According to Flynn’s taxonomy SIMD refers to a computer architecture that can process multiple data streams with a single instruction (i.e. “Single Instruction stream, Multiple Data streams”). There are different taxonomies, and within those several different sub-categories and architectures that classify as “SIMD”.
In this post, however, I refer to packed SIMD ISA:s, i.e. the type of SIMD instruction set architecture that is most common in contemporary consumer grade CPU:s. More specifically, I refer to non-predicated packed SIMD ISA:s where the details of packed SIMD processing is exposed to the software environment.
Packed SIMD
The common trait of packed SIMD architectures is that several data elements are packed into a single register of a fixed width. Here is an example of possible configurations of a packed 128 bits wide SIMD register:
For instance, a 128-bit register can hold sixteen integer bytes or four single precision floating-point values.
This type of SIMD architecture has been wildly popular since the mid 1990s, and some packed SIMD ISA:s are:
- x86: MMX, 3DNow!, SSE, SSE2, …, and AVX, AVX2, AVX-5121
- ARM: ARMv6 SIMD, NEON
- POWER: AltiVec (a.k.a. VMX and VelocityEngine)
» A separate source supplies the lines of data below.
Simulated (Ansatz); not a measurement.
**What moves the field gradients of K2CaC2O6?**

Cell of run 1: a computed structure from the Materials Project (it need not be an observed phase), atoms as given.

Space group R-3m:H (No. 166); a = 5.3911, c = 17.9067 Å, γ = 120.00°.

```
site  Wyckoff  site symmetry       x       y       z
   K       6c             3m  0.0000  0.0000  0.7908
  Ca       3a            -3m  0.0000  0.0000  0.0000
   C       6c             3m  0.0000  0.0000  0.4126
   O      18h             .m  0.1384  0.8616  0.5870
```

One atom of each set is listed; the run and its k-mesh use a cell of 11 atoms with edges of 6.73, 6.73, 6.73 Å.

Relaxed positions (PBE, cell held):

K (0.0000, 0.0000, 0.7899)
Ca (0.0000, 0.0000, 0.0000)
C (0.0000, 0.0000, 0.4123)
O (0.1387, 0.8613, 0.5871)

- MIPS: MDMX, MIPS-3D, MSA, DSP
- SPARC: VIS
- Alpha: MVI
1 AVX and later x86 SIMD ISA:s (especially AVX-512) incorporate features from vector processing, making them packed SIMD / vector processing hybrids (thus some of the aspects discussed in this article do not fully apply).
The promise of all those ISA:s is increased data processing performance, since each instruction executes several operations in parallel. However, there are problems with this model.
Flaw 1: Fixed register width
Since the register size is fixed there is no way to scale the ISA to new levels of hardware parallelism without adding new instructions and registers. Case in point: MMX (64 bits) vs SSE (128 bits) vs AVX (256 bits) vs AVX-512 (512 bits).
Adding new registers and instructions has many implications. For instance, the ABI must be updated, and support must be added to operating system kernels, compilers and debuggers.
Another problem is that each new SIMD generation requires new instruction opcodes and encodings. In fixed width instruction sets (e.g. ARM) this may prohibit any new extensions, since there may not be enough opcode slots left for adding the new instructions. In variable width instruction sets (e.g. x86) the effect is typically that instructions get longer and longer (effectively hurting code density). Paradoxically each new SIMD generation essentially renders the previous generations redundant (except for supporting binary backwards compatibility), so a large number of instructions are wasted without adding much value.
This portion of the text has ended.